This book really shines when it breaks out to discuss the CONS of a pattern. Although this isn't done for all patterns - and I wish it was - it remains very insightful ways to learn more about a pattern.
If you are an alpha user of social networking, then you'll recognize most of these patterns and this book will help you catalog them and reference them when necessary. If you are not an alpha user, then the book serves as an education first.
Really well written - easy to read.
Groundbreaking and essential
Malone and Crumlish have done the user-experience design community an amazing service with this volume. It does the hard, rigorous work that most of us simply do not have time or dedication to do -- creating the first solid set of building blocks for designing socially driven digital platforms.
The book goes beyond the easy categories of things like "blogs & wikis" and breaks those and other compounds down into their essential elements, helping us make more informed and less platform-dependent decisions.
Design patterns are always challenging to produce, especially since designers inevitably nit-pick them to death. But these patterns are up to the challenge: they actually make sense, and I suspect will stand up handsomely to the persnickety-designer test. But even if you differ with some of their particulars, it's incredibly valuable to have the heavy lifting already done, so all you have to do is react, refine and "improve" for your own use.

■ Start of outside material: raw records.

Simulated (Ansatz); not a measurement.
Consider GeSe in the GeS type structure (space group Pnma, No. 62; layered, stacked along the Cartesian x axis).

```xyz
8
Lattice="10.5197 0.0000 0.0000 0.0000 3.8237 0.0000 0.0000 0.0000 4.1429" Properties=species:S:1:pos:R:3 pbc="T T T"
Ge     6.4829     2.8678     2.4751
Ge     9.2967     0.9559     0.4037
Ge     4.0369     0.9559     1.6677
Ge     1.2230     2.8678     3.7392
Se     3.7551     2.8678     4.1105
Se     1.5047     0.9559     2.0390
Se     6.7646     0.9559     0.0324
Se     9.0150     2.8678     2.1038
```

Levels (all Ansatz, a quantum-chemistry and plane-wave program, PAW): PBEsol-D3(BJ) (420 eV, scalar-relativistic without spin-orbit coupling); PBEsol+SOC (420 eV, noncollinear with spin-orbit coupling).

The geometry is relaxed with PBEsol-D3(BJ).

More than a mere collection of patterns, the book doles out large helpings of hard-won wisdom from the authors and other veterans of the industry who have wrestled with the volatile, emergent nature of socially driven digital design.
If you're doing anything with social design, from being asked to create a corporate blog to enhancing the way employees share knowledge on your intranet, do yourself a favor and get familiar with Designing Social Interfaces.
An Excellent Pattern-based Approach To Designing Social Web Applications
This excellent handbook of Patterns for Designing Interfaces for The Social Web and Mobile Applications contains extremely valuable examples of superior Interface Components and Approaches to designing for the Social Web. If you are already in the process of designing a Social Web Application or Mobile Interface to that Application this book definitely will guide your selection of content for that Software Tool or Widget. As a beginner in the design of Interfaces involving Social or Collaborative Content I could have benefited from a more step-by-step guide to determining the goals and constraints of a Social Application prior to choosing the Patterns which will enable an excellent user interface. This guidebook to Social Web and Mobile Interface Patterns will become the Standard Excellent Reference Work for Web Design Studios executing Social Applications. If on the other hand you require (like myself) a functional guide to the steps in defining and constructing a site and a taxonomy of possible goals and constraints for your design project, this reference work may be a bit more advanced than would suit those familiarization goals.